BEIRUT — Syria's 4-day-old cease-fire appeared to be quickly eroding Sunday, with regime forces firing dozens of tank shells and mortar rounds at neighborhoods in the opposition stronghold of Homs, hours before the arrival of a first team of U.N. truce monitors.
Even though the overall level of violence has dropped, escalating regime attacks over the weekend raised new doubts about President Bashar Assad's commitment to a plan by special envoy Kofi Annan to end 13 months of violence and launch talks on Syria's political future.
Assad accepted the truce deal at the prodding of his main ally, Russia, but his compliance has been limited. He has halted shelling of rebel-held neighborhoods, with the exception of Homs, but ignored calls to pull troops out of urban centers, apparently for fear of losing control over a country his family has ruled for four decades. Rebel fighters have also kept up attacks, including shooting ambushes.
The international community hopes U.N. observers will be able to stabilize the cease-fire, which formally took effect Thursday. A six-member advance team of U.N. observers headed to Damascus on Sunday, a day after an unanimous U.N. Security Council approved such a mission. A larger team of 250 observers requires more negotiations between the U.N. and the Syrian government next week.
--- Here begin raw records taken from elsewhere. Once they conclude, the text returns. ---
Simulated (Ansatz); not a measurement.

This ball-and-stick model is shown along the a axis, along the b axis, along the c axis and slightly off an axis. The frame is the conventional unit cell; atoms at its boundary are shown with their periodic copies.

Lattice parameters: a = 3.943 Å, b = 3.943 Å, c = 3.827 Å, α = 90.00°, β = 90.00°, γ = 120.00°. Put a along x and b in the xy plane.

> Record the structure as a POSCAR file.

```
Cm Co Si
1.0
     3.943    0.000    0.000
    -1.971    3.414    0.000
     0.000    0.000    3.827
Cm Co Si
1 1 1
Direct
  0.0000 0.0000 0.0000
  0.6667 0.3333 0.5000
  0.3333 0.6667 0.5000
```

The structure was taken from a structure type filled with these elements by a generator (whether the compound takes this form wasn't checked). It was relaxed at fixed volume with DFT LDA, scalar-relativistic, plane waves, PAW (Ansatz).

With Assad seen as a reluctant participant in Annan's plan, the observers' success will depend on how much access they can negotiate in Syria and how quickly the team can grow to a full contingent, analysts said.
The Security Council demanded freedom of movement for the U.N. team, but the regime could try to create obstacles; the failure of an Arab League observer mission earlier this year was blamed in part on regime restrictions imposed on the visitors.
"This will be a serious cat-and-mouse game between the government and the U.N. for weeks to come," George Lopez, a professor of peace studies at the University of Notre Dame in Indiana said of the new observer mission. Buying time is in Assad's interest, he said.